That's Showbiz

There's much to like about Arizona Rep's flawed 'Sideshow'--but where's the orchestra?

The bearded lady's face isn't the only thing that's a little too warm and fuzzy about Sideshow, the 1997 musical about conjoined twins who graduated from freak-show status to become vaudeville sensations in the 1930s. For a production peopled with physically abnormal characters, a menacing carnival boss and "rescuers" of ambiguous sincerity, Sideshow is awfully soft-hearted.

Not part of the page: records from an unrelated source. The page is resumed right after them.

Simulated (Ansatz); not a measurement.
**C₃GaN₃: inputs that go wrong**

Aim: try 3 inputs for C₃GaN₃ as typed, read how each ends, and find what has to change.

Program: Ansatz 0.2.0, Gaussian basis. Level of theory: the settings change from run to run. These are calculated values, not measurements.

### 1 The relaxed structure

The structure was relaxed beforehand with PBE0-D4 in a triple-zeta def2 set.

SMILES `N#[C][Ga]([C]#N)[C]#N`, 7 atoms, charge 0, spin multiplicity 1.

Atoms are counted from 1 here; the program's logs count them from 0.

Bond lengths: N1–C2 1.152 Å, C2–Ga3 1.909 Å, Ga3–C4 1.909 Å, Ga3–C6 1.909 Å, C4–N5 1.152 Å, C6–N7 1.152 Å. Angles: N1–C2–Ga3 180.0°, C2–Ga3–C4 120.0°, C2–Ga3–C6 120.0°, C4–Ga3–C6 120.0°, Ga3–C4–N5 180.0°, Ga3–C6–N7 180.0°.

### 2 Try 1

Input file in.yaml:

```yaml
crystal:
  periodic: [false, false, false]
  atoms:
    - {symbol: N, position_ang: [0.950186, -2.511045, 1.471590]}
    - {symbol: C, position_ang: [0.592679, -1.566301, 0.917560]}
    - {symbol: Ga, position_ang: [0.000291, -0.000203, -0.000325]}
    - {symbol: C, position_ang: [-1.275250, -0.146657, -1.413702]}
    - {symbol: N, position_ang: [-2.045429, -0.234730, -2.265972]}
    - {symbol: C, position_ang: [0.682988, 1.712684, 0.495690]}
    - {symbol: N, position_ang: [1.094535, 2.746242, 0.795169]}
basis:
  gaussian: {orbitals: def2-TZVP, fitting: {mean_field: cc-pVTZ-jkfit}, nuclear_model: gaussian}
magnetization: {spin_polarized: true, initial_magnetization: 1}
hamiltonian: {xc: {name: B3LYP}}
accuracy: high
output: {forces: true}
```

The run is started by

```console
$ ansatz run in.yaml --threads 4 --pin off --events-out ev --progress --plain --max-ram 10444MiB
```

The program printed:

Writer Bill Russell and composer Henry Krieger (Dreamgirls) concocted a showbiz tale that tries harder to inspire affection than discomfort. As a result, Arizona Repertory Theatre's earnest and accomplished production will appeal to the crowd for whom even Carousel is a bit too dark. This exploration of the twins' inner lives is as conventional as a TV chat with Charlie Rose; what the story really needs is the twisted punk brutality of Jim Rose.

Anachronistic, you cry? Well, Krieger himself does little to evoke the story's Depression-era setting, save for a few musical gestures in the twins' show-within-a-show production numbers. The score is generic modern-pop-musical fodder, adept enough to hold your interest through the individual songs but not at all memorable. This is not to suggest an absence of craft, though; in the first act, for example, a scene in which the full company is gradually deployed in an argument over the twins' departure from the freak show is a masterly crescendo of layered musical lines.

The first act is standard rags-to-riches stuff, in which conjoined twins Daisy and Violet Hilton are discovered at a freak show by vaudeville operators Terry Connor and Buddy Foster; the young men whisk the girls off to the more-legitimate stage, and each develops a flirtation with one of the twins. The second act is more interesting, as the men reluctantly evaluate the honesty of their feelings for the twins and consider the absolute lack of privacy in a relationship with a woman literally joined at the hip to her sister. Meanwhile, Jake, who quit his "Cannibal King" freak-show gig to watch out for the twins in vaudeville, can no longer conceal his love for Violet, which causes quite a different problem: He's black, and she's not.

It's that second act, with its not-easily-resolved issues, where Sideshow becomes more interesting dramatically and more honest emotionally and historically. The real Violet and Daisy never developed satisfactory long-term relationships with men, and after their vaudeville novelty wore off, they died as supermarket clerks.

Richard T. Hanson directs the Arizona Repertory Theatre production with an eye for stage swirl; the surrounding action is perhaps a bit too busy compared to the rather static staging of the central figures, but it does succeed at creating a bigger-than-life spectacle without resorting to big sets and fancy stage machinery (the UA's new electronic motion-control system never calls attention to itself).

Alison Pahler is sweet and simple as Violet, while Jessica Dorman plays Daisy with a harder edge and saucier personality. Both have fine voices and coordinate their movement smoothly (they stand and sit against each other, rather than being joined by some sort of "twin" costume).

Kyle Harris is both boyish and confident as Buddy. Joey Snider acquits himself well as Terry, but he hasn't yet developed the charisma the role really requires. If it's charisma you want, look no further than Marcus Terrell Smith as Jake, and Jeff Haffner as the sideshow boss. Smith is in fine voice, and acts with intensity and natural dignity; Haffner, the one veteran actor in the mostly undergraduate cast, looks quietly dangerous with his bug-eyed sneer. The rest of the large ensemble handles its multiple duties well.

The one disappointing aspect of this production is the use of a "virtual orchestra," one guy delivering a pre-recorded electronic music track. This practice is becoming increasingly common, though controversial, on the professional stage, mainly as a way to avoid spending big bucks on union musicians. The music provided for this production of Sideshow was sometimes convincing, but often it was timbrally dishonest, and couldn't breathe and stretch with the live singers. There may be some educational value in training students to deal with this when they go into the real world, but it's a technique better reserved for their touring school productions. There's no shortage of music students at the University of Arizona who need the experience of playing in a pit orchestra, and no shortage of theater patrons who would appreciate their effort.